Sep 23, 2012
On September 11th, over a million people took to the streets in a European city that has, in recent years, become one of the more popular tourist destinations in the world.
And as anyone who has was there to witness the run-up to the event in recent weeks and months knows, this was no routine exercise in blowing off steam.
Most well-informed Europeans and Americans are aware that a sizable part of the population of the Basque Country--which straddles the Spanish-French border on the Atlantic end of the Pyrenees--do not consider themselves Spanish or French and would thus be quite content to have a state of their own.
What most of these same people don't know, however, is that in Catalonia, which straddles the same Spanish-French mountain border on its Mediterranean extreme, the population's sense of belonging to a society that is quite distinct from that of the rest of Spain--in language, in culture and, yes, basic modes of social comportment--is probably just as widely subscribed as it is in the Basque Country.
The big difference in this game of perception is the role that strident rhetoric, and with it, carefully planned acts of violence, have played within each nation's drive for greater political power.
Since the late 1950s, a small but important faction of the Basque nationalist movement has spoken openly about independence and how one is justified in using violence to achieve that end. Though most of these same groups have now renounced the use of force, their half-century record of bombings and assassinations are hard to overlook, especially for a media establishment that craves blood-soaked story lines.
During the same period, neither the rhetoric of independence nor the mythology and practice of armed struggle were ever major parts of the of the Catalan nationalist movement.

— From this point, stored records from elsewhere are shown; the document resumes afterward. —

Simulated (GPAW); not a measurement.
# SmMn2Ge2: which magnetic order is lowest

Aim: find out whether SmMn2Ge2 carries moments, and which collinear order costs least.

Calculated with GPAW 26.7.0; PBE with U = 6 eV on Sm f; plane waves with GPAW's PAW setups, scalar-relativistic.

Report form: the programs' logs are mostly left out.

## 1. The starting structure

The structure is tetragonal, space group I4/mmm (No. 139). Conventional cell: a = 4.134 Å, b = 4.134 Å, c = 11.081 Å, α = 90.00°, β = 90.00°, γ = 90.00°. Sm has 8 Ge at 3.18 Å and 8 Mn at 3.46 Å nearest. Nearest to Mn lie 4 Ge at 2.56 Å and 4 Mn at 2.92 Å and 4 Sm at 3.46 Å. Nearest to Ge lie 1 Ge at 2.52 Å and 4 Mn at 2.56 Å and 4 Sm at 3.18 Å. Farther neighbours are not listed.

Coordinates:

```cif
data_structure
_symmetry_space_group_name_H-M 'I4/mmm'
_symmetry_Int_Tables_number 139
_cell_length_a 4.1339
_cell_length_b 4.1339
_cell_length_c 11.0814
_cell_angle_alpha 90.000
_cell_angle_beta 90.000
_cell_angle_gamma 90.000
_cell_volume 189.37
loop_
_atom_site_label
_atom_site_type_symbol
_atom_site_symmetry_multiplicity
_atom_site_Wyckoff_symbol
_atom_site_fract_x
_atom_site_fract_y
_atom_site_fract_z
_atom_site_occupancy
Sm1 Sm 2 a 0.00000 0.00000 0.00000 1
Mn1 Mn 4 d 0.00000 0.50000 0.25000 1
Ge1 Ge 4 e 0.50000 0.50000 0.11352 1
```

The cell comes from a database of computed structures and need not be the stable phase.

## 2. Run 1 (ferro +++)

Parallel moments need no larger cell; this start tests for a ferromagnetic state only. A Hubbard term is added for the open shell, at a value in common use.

True to their deeply ingrained tradition (forged during their thousand year experience as traders all across the Mediterranean basin) of resolving social conflicts through negotiation rather than violence, the Catalans have always sought pursue their national interests through pacts with the national government in Madrid.
This, despite the fact that Madrid has never shown much reticence about using violence to quash Catalan national aspirations whenever it felt the need to do so, as was the case in 1714, 1923, and most recently, during the nearly four decades of the Franco dictatorship (1939-1975).
To put it simply, if The Basques are the wild children of the Iberian mix of nationalities, then the Catalans are the prudent uncles, always careful to choose their words and avoid the possibility of unnecessarily inflaming tensions with the rest of Spain.
In this sense, we can speak of Jordi Pujol, the man who led the Catalan Autonomous government from its inception in 1980 until 2003, as being an emblematic figure within the country. A doctor by training and a banker by vocation before entering politics, this Catholic father of seven is admired for building the region's (but in his view, his nation's) modern political and cultural infrastructure.
His long tenure in office was marked, to the frequent chagrin of his critics in both Catalonia and Madrid, by endless triangulations and obfuscations regarding the once and future role of Catalonia within the Spanish state.
Needless to say, he never came close to speaking about independence during those more than two decades in power.
Well, guess who proudly and prominently marched in last Tuesday's million-person demonstration in Barcelona?
You guessed it, Jordi Pujol.
And almost all of the significant figures from across today's Catalan political spectrum were right there with him.
After watching Walter Cronkite editorialize on the futility of the Vietnam War, Lyndon Johnson is said to have exclaimed to his assembled aides, "If I've lost Cronkite, I've lost Middle America".
Well, Spain is now having its Cronkite moment with Catalonia.
During the last few months, I have talked with hundreds of Catalans (a number of whom are quite prominent members of the academic, journalistic and policy-making sectors of the society) about their relationship with Spain. In these conversations, I have heard people who as recently as two years ago would never have dreamed of supporting independence, now saying in clear and matter-of-fact-tones, that it is the only truly sensible destiny for Catalonia.
A big story right?
I can see the headlines now.
"Millions in Spain's Richest Region March for Independence"
Or if you prefer the personal interest approach,
"Many in Mild-mannered Country Can No Longer Take It. Set to Ask for Divorce after Years of Neglect and Abuse"
Well, that's not exactly how it played out.
The evening news on the Spain's publicly-funded national network (widely seen as being a plaything of the deeply centralist, conservative ruling party) put the story at 22-minute mark of a thirty-minute broadcast!
And Madrid's El Pais, which likes to think of itself as the Spanish-speaking world's New York Times (and has the smugness and cozy relationships with officialdom prove it), gave the march and its many important related stories the minimalist treatment.
Seeing the way its journalistic cousins in Spain dealt with the event, the New York Times dutifully followed suit, publishing short reports that studiously avoided explaining any of the historical backdrop to the present Catalan dissatisfaction. Rather, they sought to frame--as did the ruling PP Party and the state TV it controls--as an annoying, but largely insignificant sideshow within Spain's larger financial crisis.
And as we all know, if the New York Times decides that something overseas is really not news, seldom will anyone in the US journalistic establishment ever dare try and prove the contrary.
That would take actual work and, perhaps more significantly, it would expose those pursing this contrary path to the possibility of being seen as an outlier, the ultimate stigma for "journalists" on the make in today's America.
The million or so Catalans marched through Barcelona the other day know what they did, and why they did it. It seems, however, that the rest of the world, taking its cue from big media, is bent on pretending it didn't really happen, or that if it happened, it really wasn't that significant.
It will be interesting to see who has the last word in this struggle to control the world's perceptions of Catalonia's shouts for freedom.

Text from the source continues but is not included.